Demo day finally comes for 2016 flooded homeowner
Related Story
BATON ROUGE - Next month will mark four years since about 140,000 homes flooded in south Louisiana. It's hard to imagine, but years after the 2016 flood, many people are still working to get their lives back together.
It was May 2018 when 2 On Your Side first met Alicia Donnell. Then, she was frustrated about the recovery process that seemed to have no end in sight. Wednesday, she received a bit of closure when her flood house was demolished by Restore Louisiana.
The Baton Rouge property off of South Harrells Ferry Road is about .1 miles from the Amite River. The house flooded with three feet of water on August 13, 2016. The land has been with Donnell's family since before she was born and has had its fair share of disasters. The original home caught fire in 2007 and was rebuilt in 2008.
The back and forth about what to do with Donnell's flooded house continued for months and months. It wasn't until 2018 did she learn the house was built in a floodway and she would never be able to repair it and move back in.
"I had never heard of a floodway," she said. "I had to go look it up to figure out what it meant."
A floodway is an area where water is expected to flow. In 2016, about 580 homes flooded in a designated Louisiana floodway. It was particularly challenging for Donnell, who learned that federal dollars could not be used to repair or rebuild a home in a floodway. Pat Forbes, the Executive Director of the Office of Community Development has been with Donnell throughout the process.
"It's against the law for us to put federal money into rebuilding a home in a floodway," Forbes said. "The only way we could help people like Ms. Donnell was to get them out of the floodway by buying them out."
Donnell is one of 67 homeowners that are part of the Restore Louisiana Solution 4 Buyout Program. The program helps address severe repetitive flood loss. Of those 67 award acceptances, 63 buyouts have closed and 30 of those homes have been demolished, totaling $10,118,707 in disbursements. Donnell accepted the Solution 4 servitude option, where she sold the developmental rights on her property to the Louisiana Land Trust but keeps ownership of the land as open space. Also as part of Solution 4, two neighborhoods that have experienced repetitive loss are involved in the buyout process. There are a total of 82 homes in Silverleaf in Ascension Parish and Pecan Acres in Pointe Coupee Parish that are being bought and will be demolished. The state is rebuilding homes for those residents.

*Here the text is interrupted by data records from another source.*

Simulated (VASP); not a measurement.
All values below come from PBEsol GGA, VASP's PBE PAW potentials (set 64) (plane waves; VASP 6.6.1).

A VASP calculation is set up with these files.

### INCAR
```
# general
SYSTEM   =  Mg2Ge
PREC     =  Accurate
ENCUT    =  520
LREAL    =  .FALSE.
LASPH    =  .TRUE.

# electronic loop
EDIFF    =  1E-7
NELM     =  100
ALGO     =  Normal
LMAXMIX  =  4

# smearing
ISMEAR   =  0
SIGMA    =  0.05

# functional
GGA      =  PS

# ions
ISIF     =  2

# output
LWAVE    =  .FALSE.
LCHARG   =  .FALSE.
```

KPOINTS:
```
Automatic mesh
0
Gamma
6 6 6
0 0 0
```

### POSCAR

Donnell thought she'd never see the day where she'd be bought out by Restore Louisiana. It's taken almost four years to get to this point.
"I had numerous people say well, just move on," she said. "I had to look at them and say, move on with what?"
Donnell says even though her home won't be where it once stood, the family property will always be something special.
"This property will always be where I grew up, no matter what happens to it will always be where I took my first step - it's just home," Donnell said.
To date, the Homeowner Assistance Program has offered over $670 million in grant funds to about 17,300 homeowners to repair or reconstruct their homes. Restore says 96 percent of the projects constructed by the program are complete and 79 percent of the homes being repaired or rebuilt by the owners are complete. It's hoping to wrap up the repairs and reconstructions by the end of the year.
"Are we glad we got $1.7 billion in federal funds to help people get out of harm's way and get their homes rebuilt, absolutely," Forbes said.
Donnell is currently searching for a new home.